“What Should I Invest In?”

By in Asset Allocation, Investing | 11 comments

The question came up during my mammogram (yuck), after learning I taught Investments at a local university.

The technician was an attractive single woman putting the max into her 401(K). I asked about her investments and she said they were through her employer and that they were aggressive. She was worried because the stock market was rocky and her investments weren’t going up enough.

She followed up by asking, “Are you investing in real estate?” When I replied, just my own home, she followed up with the query, “Isn’t real estate how someone gets rich?”

I replied that there were multitudes of ways to get rich.

“Have you considered investing in index funds?” was my next question.

She wasn’t sure what they were.

My final question was this, “When do you expect to retire?”

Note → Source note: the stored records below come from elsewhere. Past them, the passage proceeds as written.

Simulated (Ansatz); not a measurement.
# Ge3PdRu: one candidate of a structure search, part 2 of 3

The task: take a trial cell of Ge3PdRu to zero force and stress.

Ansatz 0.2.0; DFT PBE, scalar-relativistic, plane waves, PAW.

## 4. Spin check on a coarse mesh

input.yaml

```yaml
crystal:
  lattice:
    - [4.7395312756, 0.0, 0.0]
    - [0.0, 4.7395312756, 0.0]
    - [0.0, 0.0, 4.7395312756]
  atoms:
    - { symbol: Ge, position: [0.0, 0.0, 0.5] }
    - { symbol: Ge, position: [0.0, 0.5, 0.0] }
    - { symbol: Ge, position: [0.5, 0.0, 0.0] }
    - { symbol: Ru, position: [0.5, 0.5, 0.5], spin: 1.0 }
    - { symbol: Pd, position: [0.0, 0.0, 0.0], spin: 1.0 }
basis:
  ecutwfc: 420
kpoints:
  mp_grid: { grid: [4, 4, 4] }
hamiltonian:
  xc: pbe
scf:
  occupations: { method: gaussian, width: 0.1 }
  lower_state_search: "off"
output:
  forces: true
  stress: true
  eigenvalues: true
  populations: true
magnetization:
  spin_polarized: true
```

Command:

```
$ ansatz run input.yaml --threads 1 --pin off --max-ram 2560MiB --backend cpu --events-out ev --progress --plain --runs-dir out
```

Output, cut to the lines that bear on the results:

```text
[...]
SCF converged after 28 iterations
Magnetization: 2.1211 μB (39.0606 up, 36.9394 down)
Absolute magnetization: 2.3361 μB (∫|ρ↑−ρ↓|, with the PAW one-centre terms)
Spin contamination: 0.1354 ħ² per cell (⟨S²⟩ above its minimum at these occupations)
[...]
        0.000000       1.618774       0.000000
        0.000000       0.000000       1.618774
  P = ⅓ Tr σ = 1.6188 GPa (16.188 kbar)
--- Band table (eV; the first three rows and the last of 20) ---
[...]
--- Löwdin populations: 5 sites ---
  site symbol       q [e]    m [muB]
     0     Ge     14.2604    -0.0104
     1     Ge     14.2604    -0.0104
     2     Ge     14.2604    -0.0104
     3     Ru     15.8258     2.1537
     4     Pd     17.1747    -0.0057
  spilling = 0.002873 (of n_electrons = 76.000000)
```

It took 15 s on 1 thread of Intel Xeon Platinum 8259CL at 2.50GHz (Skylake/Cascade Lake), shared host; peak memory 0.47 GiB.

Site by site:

To this she replied, “About 20 years.”

The Analysis

This brief dialogue represents the gap in financial knowledge of many investors. This intelligent and well employed woman is doing great by putting money into her retirement account. But that step alone is not enough to secure her financial future. Let’s break it down a bit.

What she is doing well

She is contributing over $1,000.00 per month into her retirement account. She is invested aggressively. With 20 years until retirement, it’s not a bad idea to invest aggressively. The more risk one takes, the greater the possibility that she will earn outsized returns. (Notice I said, possibility, as there are no guarantees that her investments will perform to her expectations.)

What She Needs to Improve Upon

This investor must know in what she is invested, the characteristics of that investment, as well as the expected risks in relation to their returns.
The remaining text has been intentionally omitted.